This Morning on the Mix Morning Fix, I told a story about NASA drilling a hole into Yellowstone to relieve some pressure under the crust, preventing the impending supervolcano explosion.

 

Well, I was kind of right.

 

Despite a recent spike in seismic activity in the area, the chance of a supervolcano eruption occurring this year is slim. According to the U.S Geological Survey, the yearly probability of another supervolcano eruption is only 1-in-730,000.

 

So for now, we’re pretty safe.

But wait! There’s more:

Just because it won’t happen for a while, doesn’t mean it will never happen. And when it does, it will be devastating. Were Yellowstone to “super-erupt,” it would cause a chain reaction of other eruptions killing many of us in the western part of the United States instantly.
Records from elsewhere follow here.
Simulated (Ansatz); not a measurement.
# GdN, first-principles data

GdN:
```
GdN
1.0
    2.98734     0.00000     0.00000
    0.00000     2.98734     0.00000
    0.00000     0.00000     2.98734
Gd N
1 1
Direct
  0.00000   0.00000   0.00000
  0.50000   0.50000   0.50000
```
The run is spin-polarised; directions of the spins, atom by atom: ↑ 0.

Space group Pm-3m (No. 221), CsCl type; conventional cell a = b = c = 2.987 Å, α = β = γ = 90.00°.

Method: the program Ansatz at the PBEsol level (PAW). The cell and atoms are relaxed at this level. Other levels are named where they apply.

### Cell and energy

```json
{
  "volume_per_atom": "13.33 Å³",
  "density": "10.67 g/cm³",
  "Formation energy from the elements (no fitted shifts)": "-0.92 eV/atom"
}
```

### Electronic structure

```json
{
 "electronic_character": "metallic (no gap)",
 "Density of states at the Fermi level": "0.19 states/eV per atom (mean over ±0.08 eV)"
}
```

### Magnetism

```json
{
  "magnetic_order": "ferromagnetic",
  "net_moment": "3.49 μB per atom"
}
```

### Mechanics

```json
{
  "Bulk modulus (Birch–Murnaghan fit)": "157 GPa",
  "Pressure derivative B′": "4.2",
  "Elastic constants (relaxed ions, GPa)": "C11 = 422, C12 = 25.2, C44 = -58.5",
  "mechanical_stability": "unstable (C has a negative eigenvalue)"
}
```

If that weren’t enough, the ash and dust from the blast would destroy the majority of our food crops. So, for those of us who survive the initial blast, we’ll have no food and the economy will topple.

Never fear, science is here!

In an interview with the BBC, Brian Wilcox of Nasa’s Jet Propulsion Laboratory (JPL), had this to say:

“I was a member of the Nasa Advisory Council on Planetary Defense which studied ways for Nasa to defend the planet from asteroids and comets… I came to the conclusion during that study that the supervolcano threat is substantially greater than the asteroid or comet threat.”

Wilcox goes on to outline NASA’s potential plan to prevent a Yellowstone eruption. The gist of which is to drill about 30 thousand feet into the earth’s crust, pump water down, which would cool the molten rock little by little, day by day.

According to National Geographic, “These fluids rob the magma of their heat. By adding water to the fluids, NASA will cool down the volcano’s heat significantly.”

The cost of this project? $3.46 billion. Which is a lot of money. Especially when you consider one teeny, tiny detail found in the National Geographic article:

“The drill will not touch the magma, as that would cause massive depressurization and could even set Yellowstone off. It’ll sit above the magma, 10 km deep in the hydrothermal fluids.”

 The good news? Scientists could use the steam generated from cooling system as a form of clean, renewable energy. A process that is already working very well in Iceland.

TL;DR The chance of a Yellowstone super-eruption is slim. But even if it were impending, NASA is planning on a way to stop it… Or the could blow us all up. It’s a bit of a gamble.